The master himself denies any reference to Greek mythology, explaining the appearance of these images due to the scorching emotional conflict inside his soul that comes out as a burst of growing inspiration. The artist says, “A human being, having two eyes, is always blind in one. He can’t see in the other person simultaneously a sinner and a Saint, especially if he experiences the negative feelings for him. We are blind in one eye and do not notice a lot of interesting and useful things. We are clumsy and lame, since a human being does not use his full potential and we are all far away from perfection…”
In the works of R. Akramov, there are no anatomically correctly depicted human beings. The plastic of the images in his pieces of art seems deliberately simplified, what renders the forms primitive, like the creativity of the child or the prehistoric drawings. This makes the artwork of R. Akramov affined to the primitivism style and with creativeness of the artists of the naive art.
The plastic idioms on the painter’s canvases have distinct features. As if he “sculpts” the shape out of the clay mass. These images can be compared with the conceptual sculptural modeling of that stage of creation, when the idea is still fresh and not elaborated, it is not “dissected” by the artistic tools to “something superfluous, and to something useful that should remain”, and is not brought to perfection. In this fashion the artist expresses his allusions about the imperfection of a human being, who has an inherent core for his development, but the choice is always reserved with each of us. The disproportion in the interpretation of the characters’ shapes, deliberately emphasizing their “stockiness”, invokes the reflection about the worldliness of these images. In the artist’s works can be seen the large heads without necks as though rising right from the torso, and with usually short limbs having exaggeratedly large wrists and feet.
His canvas entitled “Love” is clearly horizontally divided into two parts – heaven and earth. The cold skies are reflected in the beauty of the blossoming earthly life, and are vertically divided into two parts, as well – the groups of figures. Thick paints are used for depiction of the figures, which makes them chunky and deprived of any lyric. These are the two individual images, each of which telling its own story. The lonely Mejnun tries to escape the cold and warm up himself, but he is in the middle of a giant ocean and turns into a frozen green statue, which gaze is directed to the equally lonely Moon. It seems like only the Moon can understand his pain.

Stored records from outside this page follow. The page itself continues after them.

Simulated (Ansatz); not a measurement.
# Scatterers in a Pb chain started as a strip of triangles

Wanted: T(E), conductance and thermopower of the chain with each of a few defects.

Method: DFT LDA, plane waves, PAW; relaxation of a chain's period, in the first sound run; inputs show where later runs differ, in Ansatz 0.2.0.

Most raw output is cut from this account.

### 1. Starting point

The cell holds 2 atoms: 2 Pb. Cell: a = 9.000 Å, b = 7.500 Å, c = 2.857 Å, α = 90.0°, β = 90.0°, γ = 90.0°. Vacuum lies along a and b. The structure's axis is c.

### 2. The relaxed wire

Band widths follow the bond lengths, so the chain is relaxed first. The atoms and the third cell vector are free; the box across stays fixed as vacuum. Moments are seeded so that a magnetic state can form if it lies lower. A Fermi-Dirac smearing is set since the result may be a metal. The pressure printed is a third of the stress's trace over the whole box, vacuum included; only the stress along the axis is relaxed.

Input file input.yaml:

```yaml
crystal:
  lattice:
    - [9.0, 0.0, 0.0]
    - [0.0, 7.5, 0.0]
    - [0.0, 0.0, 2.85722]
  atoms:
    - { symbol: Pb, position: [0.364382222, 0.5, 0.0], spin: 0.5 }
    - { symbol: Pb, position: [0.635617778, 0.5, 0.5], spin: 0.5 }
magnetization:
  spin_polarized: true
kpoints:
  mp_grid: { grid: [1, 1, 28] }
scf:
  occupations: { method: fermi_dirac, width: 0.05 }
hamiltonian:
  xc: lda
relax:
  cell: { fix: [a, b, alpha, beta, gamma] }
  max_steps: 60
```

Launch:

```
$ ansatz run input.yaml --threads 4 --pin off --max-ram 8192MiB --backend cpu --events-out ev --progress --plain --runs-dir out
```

In contrast to this figure, we can observe the lovers, fused together in the impulse of passion and seen as a single figure. Cyclopean eyes merge together into one glance and remind one slanting eye. These figures are painted in light shades of white and pink colors. They revel in each other, turning into one: one flesh, one life, one world. They have each other and they do not need anything else. The basis of the composition is the opposition of symmetrical parts – the upper and lower ones, the left and the right, it is a kind of scales, where are weighed the loneliness and suffering through meditation as the path of the poets, and hedonistic union as an earthly life. As though we are reading a message: “Feels cold – Suffers. Warms up – Lives. Who can be satisfied with it?!”
The merging of bodies and souls we can see in other works by the artist. In the painting “The Travelers” there is no sharp contrast of color. In this painting, we can see the intertwining of three figures with exaggerated limbs. These, in particular, are the twisted shoulders and the bodies in general, uncomfortably leaning on divaricated fingers. The artist deliberately distorts the external anatomy of the human body – the twisted angles, incorrect number of fingers and the conscious mixing of bodies – all that intends expressive perception. Interestingly, these subjects do not look like the shapeless matter. There are explicit associations with the concepts of the “family”, “motherhood”, and “protection”. Call for consideration elaborately scattered red fruits (apples!?) – a well-known symbol of the prohibition, discord, original sin, etc. At the same time, the apple is a well-known symbol of the fruit of knowledge. In the painting the apples in abundance are surrounding the characters of “the man” and “the woman”, who are indifferently watching the fruits falling from the sky. This painting is “reasonable” and even too rational.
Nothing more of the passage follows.